On 6/18/20 2:50 PM, Jonathan Lemon wrote:
> On Thu, Jun 18, 2020 at 11:12:57AM -0700, Eric Dumazet wrote:
>>
>>
>> On 6/18/20 9:09 AM, Jonathan Lemon wrote:
>>> Adds a "rx_hd_split" private flag parameter to ethtool.
>>>
>>> This enables header splitting, and sets up the fragment mappings.

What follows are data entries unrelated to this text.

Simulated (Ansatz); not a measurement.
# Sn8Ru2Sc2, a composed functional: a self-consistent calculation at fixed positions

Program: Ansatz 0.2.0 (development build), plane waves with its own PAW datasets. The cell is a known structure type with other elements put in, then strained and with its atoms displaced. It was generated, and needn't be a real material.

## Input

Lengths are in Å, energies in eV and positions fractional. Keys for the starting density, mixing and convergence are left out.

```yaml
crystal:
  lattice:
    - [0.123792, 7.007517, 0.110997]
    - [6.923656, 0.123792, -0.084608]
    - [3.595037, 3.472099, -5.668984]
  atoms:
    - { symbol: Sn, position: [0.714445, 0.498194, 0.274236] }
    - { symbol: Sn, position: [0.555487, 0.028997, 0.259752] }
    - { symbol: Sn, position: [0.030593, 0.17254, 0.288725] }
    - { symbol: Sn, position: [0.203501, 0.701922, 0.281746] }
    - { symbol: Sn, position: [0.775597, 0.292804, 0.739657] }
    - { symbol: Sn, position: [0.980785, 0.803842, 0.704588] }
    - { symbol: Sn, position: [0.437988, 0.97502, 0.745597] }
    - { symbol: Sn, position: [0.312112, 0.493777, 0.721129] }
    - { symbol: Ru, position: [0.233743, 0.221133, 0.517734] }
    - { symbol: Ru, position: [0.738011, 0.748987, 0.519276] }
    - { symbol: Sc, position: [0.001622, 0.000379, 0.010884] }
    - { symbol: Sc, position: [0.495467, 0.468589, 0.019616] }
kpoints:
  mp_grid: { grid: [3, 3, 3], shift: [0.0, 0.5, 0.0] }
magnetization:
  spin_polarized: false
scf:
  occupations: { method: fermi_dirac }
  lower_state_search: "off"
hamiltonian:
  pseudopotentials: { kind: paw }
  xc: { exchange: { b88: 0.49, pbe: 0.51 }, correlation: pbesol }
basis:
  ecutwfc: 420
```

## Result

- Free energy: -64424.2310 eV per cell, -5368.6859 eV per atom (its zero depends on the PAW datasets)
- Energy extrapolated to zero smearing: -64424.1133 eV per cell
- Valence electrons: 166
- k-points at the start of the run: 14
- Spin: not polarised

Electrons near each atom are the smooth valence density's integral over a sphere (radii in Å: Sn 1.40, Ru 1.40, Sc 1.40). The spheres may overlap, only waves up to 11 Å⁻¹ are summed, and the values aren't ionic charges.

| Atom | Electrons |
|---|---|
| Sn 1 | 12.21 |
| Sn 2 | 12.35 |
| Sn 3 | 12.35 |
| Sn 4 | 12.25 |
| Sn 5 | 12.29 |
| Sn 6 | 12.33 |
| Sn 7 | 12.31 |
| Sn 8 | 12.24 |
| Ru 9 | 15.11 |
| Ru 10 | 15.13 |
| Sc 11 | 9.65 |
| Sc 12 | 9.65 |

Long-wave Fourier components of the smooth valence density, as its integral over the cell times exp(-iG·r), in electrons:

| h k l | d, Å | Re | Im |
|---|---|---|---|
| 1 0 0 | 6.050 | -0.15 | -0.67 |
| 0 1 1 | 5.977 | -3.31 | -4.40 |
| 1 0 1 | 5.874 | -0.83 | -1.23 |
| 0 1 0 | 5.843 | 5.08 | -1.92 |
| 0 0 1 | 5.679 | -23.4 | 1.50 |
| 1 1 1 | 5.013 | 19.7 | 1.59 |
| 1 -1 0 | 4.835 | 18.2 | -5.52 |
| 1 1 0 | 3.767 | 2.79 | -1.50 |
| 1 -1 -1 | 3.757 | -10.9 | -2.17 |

>>> The feature is currently only enabled for netgpu channels.
>>
>> We are using a similar idea (pseudo header split) to implement
>> 4096+(headers) MTU at Google,
>> to enable TCP RX zerocopy on x86.
>>
>> Patch for mlx4 has not been sent upstream yet.
>>
>> For mlx4, we are using a single buffer of 128*(number_of_slots_per_RX_RING),
>> and 86 bytes for the first frag, so that the payload exactly fits a 4096
>> bytes page.
>>
>> (In our case, most of our data TCP packets only have 12 bytes of TCP options)
>>
>>
>> I suggest that instead of a flag, you use a tunable, that can be set by
>> ethtool,
>> so that the exact number of bytes can be tuned, instead of hard coded in the
>> driver.
>
> Sounds reasonable - in the long run, it would be ideal to have the
> hardware actually perform header splitting, but for now using a tunable
> fixed offset will work. In the same vein, there should be a similar
> setting for the TCP option padding on the sender side.
>
Some NIC have variable header split (Intel ixgbe I am pretty sure)
We use a mix of NIC, some with variable header splits, some with fixed pseudo
header split (mlx4)
Because of this, we had to limit TCP advmss to 4108 (4096 + 12), regardless of
the NIC abilities.